Let’s cut to the chase. The main difference between Chapter 11 liquidation and Chapter 7 is that you, as the debtor, remain “debtor in possession.” In other words, you have control over the sale process. You also control the distribution of assets through the bankruptcy court.

In a Chapter 7 case, by contrast, you are immediately taken out of possession. You no longer have right title or interest to any of your assets. In other words, except for special exceptions (known as “exemptions”), you lose control over your real property and personal property. (You also surrender control over your liabilities, but that’s likely much less important.)

Keep Control

Critically and additionally, when you file for Chapter 7, you also no longer control any litigation you’re pursuing. In other words, the bankruptcy trustee can block you from having control or a say about litigation to be pursued.

For instance, let’s say that your husband, Peter, got hit from behind on the New Jersey Turnpike six months ago. The truck driver at fault had been speeding while driving way in excess of allowable hours. The accident left Peter in traction. He had to step down from his lucrative (but intense) position as Vice President of a bank in Manhattan. Peter’s sudden lack of income created a cash flow emergency for the family, prompting the need for debt relief. He initiated a lawsuit against the trucking company to recover damages. However, this might take months or longer to sort out.

If you and Peter file for Chapter 7, you can’t determine a settlement on that lawsuit. The trustee gets to control the outcome.

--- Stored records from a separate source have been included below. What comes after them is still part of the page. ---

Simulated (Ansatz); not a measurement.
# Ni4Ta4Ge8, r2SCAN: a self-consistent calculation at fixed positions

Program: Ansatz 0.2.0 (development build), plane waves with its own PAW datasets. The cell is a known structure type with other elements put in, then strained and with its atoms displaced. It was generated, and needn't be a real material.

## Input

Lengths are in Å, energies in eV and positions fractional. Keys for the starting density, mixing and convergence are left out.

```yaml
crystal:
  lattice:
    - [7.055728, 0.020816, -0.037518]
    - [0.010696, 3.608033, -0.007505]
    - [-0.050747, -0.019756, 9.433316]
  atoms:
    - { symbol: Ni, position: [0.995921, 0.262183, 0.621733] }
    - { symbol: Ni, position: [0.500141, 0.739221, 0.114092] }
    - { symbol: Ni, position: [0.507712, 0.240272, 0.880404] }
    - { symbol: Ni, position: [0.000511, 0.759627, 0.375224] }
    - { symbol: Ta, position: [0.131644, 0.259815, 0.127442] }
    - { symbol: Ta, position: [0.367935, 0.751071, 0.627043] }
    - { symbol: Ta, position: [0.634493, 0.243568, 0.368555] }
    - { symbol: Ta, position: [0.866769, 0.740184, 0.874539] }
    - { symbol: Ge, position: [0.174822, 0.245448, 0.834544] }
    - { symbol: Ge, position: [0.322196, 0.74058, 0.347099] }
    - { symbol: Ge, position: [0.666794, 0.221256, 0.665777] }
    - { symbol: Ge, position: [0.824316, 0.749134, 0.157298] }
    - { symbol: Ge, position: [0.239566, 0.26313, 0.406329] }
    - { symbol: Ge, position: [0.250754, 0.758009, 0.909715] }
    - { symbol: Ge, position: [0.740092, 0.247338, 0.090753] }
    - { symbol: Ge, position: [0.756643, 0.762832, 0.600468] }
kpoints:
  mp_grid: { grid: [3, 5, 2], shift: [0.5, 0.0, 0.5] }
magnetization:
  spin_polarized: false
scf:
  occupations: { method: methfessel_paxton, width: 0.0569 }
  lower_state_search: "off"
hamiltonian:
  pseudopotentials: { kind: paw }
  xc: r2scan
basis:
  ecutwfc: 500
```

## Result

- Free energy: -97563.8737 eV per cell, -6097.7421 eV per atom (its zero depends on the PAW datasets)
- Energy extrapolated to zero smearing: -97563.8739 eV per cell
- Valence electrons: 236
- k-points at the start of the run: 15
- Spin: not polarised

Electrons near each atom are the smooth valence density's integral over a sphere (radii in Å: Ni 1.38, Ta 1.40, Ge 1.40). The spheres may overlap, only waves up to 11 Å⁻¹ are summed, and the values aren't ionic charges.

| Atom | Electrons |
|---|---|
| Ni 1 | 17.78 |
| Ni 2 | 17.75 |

With a Chapter 11, that loss of control doesn’t happen. You stay in the driver’s seat and manage the liquidation process. Basically, the only way you get bumped out is if you do things that are improper or if you grossly mismanage assets to the detriment of creditors.

However, as we’ve discussed previously, the 11 brings with it higher legal fees, and it’s a more complicated process.

Here’s another example to clarify. You might do a Chapter 11 liquidation if you have a business propped up with a lot of personal guarantees—but selling off the assets of the business wouldn’t be enough to get relief, because creditors are still pursuing you personally. Through a liquidating Chapter 11 plan you can sell off assets to keep the business alive and we can often utilize this process to help you get creditors to take these distributions in exchange for relief from even oyur personal residual liability.